How to calculate expected value and variance if,
- \(Z=\alpha+X\)
- \(Z=\alpha X\)
- \(Z=X+Y\)
- \(Z=X*Y\)
- \(Z=\alpha+X\)
- \(\mu_Z=\alpha+\mu_X,\;\;\;\sigma_Z^2=\sigma_X^2\)
- \(Z=\alpha X\)
- \(\mu_Z=\alpha\mu_X,\;\;\;\sigma_Z^2=\alpha^2\sigma^2_X\)
- \(Z=X+Y\)
- \(\mu_Z=\mu_X+\mu_Y,\;\;\;\sigma_Z^2=\sigma^2_X+\sigma^2_Y\)
- \(Z=X*Y\)
\(\mu_Z=\mu_X*\mu_Y\)
Note the density function and the cumulative distribution of composed random variables (as X+Y or XY) is in general not easy to determine, although mean and variance can easily be determined.
What is the estimator of the probability density function?
The histogram, which contains the relative occurrence divided by the bin width.
Choice of the number of bins K for a histogram
non-trivial:
- square-root choice: \(k=\sqrt{n}\)
- Sturges' formula (assumes Gausssian): \(k=log_2n+1\)
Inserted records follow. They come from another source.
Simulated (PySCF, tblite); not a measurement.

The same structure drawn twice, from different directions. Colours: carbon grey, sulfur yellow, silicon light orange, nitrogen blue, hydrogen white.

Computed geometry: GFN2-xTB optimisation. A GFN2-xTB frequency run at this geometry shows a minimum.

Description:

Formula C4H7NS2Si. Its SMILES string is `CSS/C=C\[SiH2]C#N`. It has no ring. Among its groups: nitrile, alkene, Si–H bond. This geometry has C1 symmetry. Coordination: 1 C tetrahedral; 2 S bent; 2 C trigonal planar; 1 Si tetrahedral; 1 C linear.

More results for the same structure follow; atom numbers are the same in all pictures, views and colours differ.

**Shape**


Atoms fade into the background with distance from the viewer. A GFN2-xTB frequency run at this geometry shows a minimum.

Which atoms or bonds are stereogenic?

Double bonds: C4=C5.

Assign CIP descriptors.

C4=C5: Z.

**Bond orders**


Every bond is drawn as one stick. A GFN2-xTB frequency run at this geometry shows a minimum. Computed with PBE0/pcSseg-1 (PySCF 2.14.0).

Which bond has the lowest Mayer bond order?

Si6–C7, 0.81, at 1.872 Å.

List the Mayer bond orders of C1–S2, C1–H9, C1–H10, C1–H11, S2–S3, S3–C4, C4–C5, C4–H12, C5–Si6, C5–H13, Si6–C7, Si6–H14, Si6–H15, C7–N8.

- Rice rule \(k=ceil(2n^{1/3})\)
When is an estimator consistent?
The estimator \(\widehat{\Theta}\), as a function of the random variable X, is again a random variable. Therefore every estimator has an expected value and variance.
An estimator is called consistent if:
\(P(|\widehat{\Theta}-\Theta|>\epsilon)\rightarrow0\;\;for\;\;N\rightarrow\infty\)
for all \(\epsilon >0\)
Example: The estimator for the expected value \(\widehat{\Theta}=\widehat{\mu}\) (the sample mean) is consistent (law of the large numbers).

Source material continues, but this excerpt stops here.